Review
Books

How to force historians to use their eyes: book urges academics to 'take art more seriously'

Princeton University's Theodore K. Rabb says more visual materials—not only written records—should be explored

Velázquez’s Las Meninas (1656) Courtesy of the Museo del Prado, Madrid

Since the 19th-century revolution in historical writing, the study of the past has reified the value of written records, sometimes even seen as the only guarantee of absolute verity. During the past academic generation, however, this approach has been steadily undermined, as postmodernism has forced historians to recognise the constructed nature of all textual accounts and to question their own reliance solely upon the written word. Simultaneously, and linked to this recognition, the cultural turn has encouraged the exploration of a far wider range of potential sources, many of which are material or visual in nature.

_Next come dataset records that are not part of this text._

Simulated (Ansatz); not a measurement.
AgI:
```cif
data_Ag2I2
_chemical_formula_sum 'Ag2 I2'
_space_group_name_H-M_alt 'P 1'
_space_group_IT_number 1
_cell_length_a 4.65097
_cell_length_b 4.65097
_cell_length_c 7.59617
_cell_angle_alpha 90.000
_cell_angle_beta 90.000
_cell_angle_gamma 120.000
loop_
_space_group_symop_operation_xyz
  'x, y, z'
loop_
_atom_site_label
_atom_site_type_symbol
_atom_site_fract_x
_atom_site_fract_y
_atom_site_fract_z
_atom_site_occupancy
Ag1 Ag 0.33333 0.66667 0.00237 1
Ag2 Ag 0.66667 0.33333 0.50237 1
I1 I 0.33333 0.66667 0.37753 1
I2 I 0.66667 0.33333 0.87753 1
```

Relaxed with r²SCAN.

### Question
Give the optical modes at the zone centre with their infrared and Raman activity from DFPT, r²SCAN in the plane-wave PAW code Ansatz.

Historians have not all been blind to the potential of art and architecture. The Swiss Jacob Burckhardt (1818-97), the founder of approaches to the Italian Renaissance and an early advocate of cultural history, had initially been an art historian, and visual sources always occupied a crucial place in his writings. Johan Huizinga (1872-1945), another who championed a cultural approach, derived the inspiration for his celebrated Autumn of the Middle Ages from the paintings of the brothers Hubert and Jan van Eyck. In our own generation, Simon Schama has demonstrated the value of the visual arts for historians in a celebrated series of books and television series.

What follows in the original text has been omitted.